Finding asbestos materials in a public building is still a regular occurrence in the UK – more than thirty years after the deadly insulation was first banned. Despite of asbestos awareness and training, building firms continue to be caught out by neglecting to check for the material. Even when it is uncovered, firms can fail to take adequate precautions for its safe removal. In the latest example, both building workers and residents at three block of flats were at risk of exposure to asbestos dust from soffit replacement work being carried out.
A soffit is most often found as a constructed enclosure connecting an exterior wall to the edge of the roof under the eaves. It’s purpose is to protect the rafters from the weather and allow ventilated air to circulate. Regular reports of the contents from the latest flytipping incident make it highly likely that people would be more aware of asbestos materials contained in corrugated garage roofs or internal wallboards. However, asbestos soffits were widely installed in housing estates and other residential properties, as well as commercial and industrial premises during the peak period of asbestos use in construction, during the 1950s, 60s, and 70s.
Company failed to carry out the required asbestos survey
In a matter last year involving the replacement of soffits at a south London housing estate, the property management company failed to carry out the required asbestos survey. The building firm hired for the roof work did have the materials analysed and became aware that the soffits contained asbestos. Despite of knowing about the presence of asbestos, the firm proceeded with the removal of the soffits without ensuring adequate precautions were taken to protect their workers and the estate residents from potential exposure to the fibre dust.
How to account for the continuing problems that the small building industry appears to have with asbestos? In a recent national survey of 500 construction workers, commissioned by the Institution of Occupational Safety and Health (IOSH), around one in six said they had “never been informed of the mesothelioma risk from asbestos exposure” as well as “not being given any training in how to manage the risk.” Nearly 1 in three also admitted they never checked the asbestos register before starting work at a new site.
Following an investigation by the Health and Safety Executive (HSE) both the property management company and the building firm were fined a total of £35,108 for offences under the Control of Asbestos Regulations 2012. The HSE pointed out that the incident could have been avoided if the companies had taken “appropriate action to identify the type of asbestos” and “engage an appropriately qualified contractor to carry out the work safely.”
Around thirty per cent of asbestos could be present
The immediate and widescale health dangers to workers handling asbestos (and to members of the public) cannot be under-estimated. There are 23.8 million domestic properties in England, of which, around 1 in 6 (3.9 million) were built before 1900, according to the Valuation Office Agency, June 2016.
Large-scale building of council housing across the UK began in the 1920s. From 1945 onwards, when 100,000 tons of asbestos on average was imported annually, around 300,000 new properties were built every year. As low cost insulation and fireproofing, asbestos fibres were used in producing hundreds of building materials installed in walls, ceilings, floors, and to line hot water and heating systems in millions of private and council residential properties.

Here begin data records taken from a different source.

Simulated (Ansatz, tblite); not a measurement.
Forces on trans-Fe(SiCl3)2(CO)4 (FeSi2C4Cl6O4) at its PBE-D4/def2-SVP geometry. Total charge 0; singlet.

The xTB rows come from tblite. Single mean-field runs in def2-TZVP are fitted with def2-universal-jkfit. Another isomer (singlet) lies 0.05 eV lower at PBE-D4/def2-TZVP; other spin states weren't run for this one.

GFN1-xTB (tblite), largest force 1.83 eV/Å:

It’s estimated that in older domestic property, around thirty per cent of asbestos could be present in the form of textured and sprayed ceiling coatings and wall cladding. A further ten to fifteen per cent may be found in the form of cement panel ceilings, lagging around boiler flue pipes and ducts, cold water storage tanks, cement roofing panels and roofing felt, roof eaves, soffits, gutters, and rainwater pipes.
No building constructed up until end of 1999 should be considered asbestos free
During the 1960s, imports of asbestos had increased to around 160,000 tons per year as the proportion of council owned housing rose to 50 per cent. Between 1965 and 1970, at the height of UK asbestos imports of 170,000 tons annually, 1.3 million new homes were built. Since the Housing Act 1980, when the Right to Buy scheme was introduced, ex-council houses bought on the scheme may have changed ownership many times on the private market and many have been renovated in the intervening years.
Following the mid-80s ban on the most dangerous brown and blue asbestos fibre types, many buildings had their asbestos removed. Where asbestos was found to be undamaged and stable, the materials were left in place to be “managed” using an accompanying register to identify its exact location in the building – most notably, in schools. The professional building industry warn that there are still around half a million properties containing asbestos, and no building constructed up until the end of 1999 – when imports of white asbestos were finally banned – should be considered asbestos free.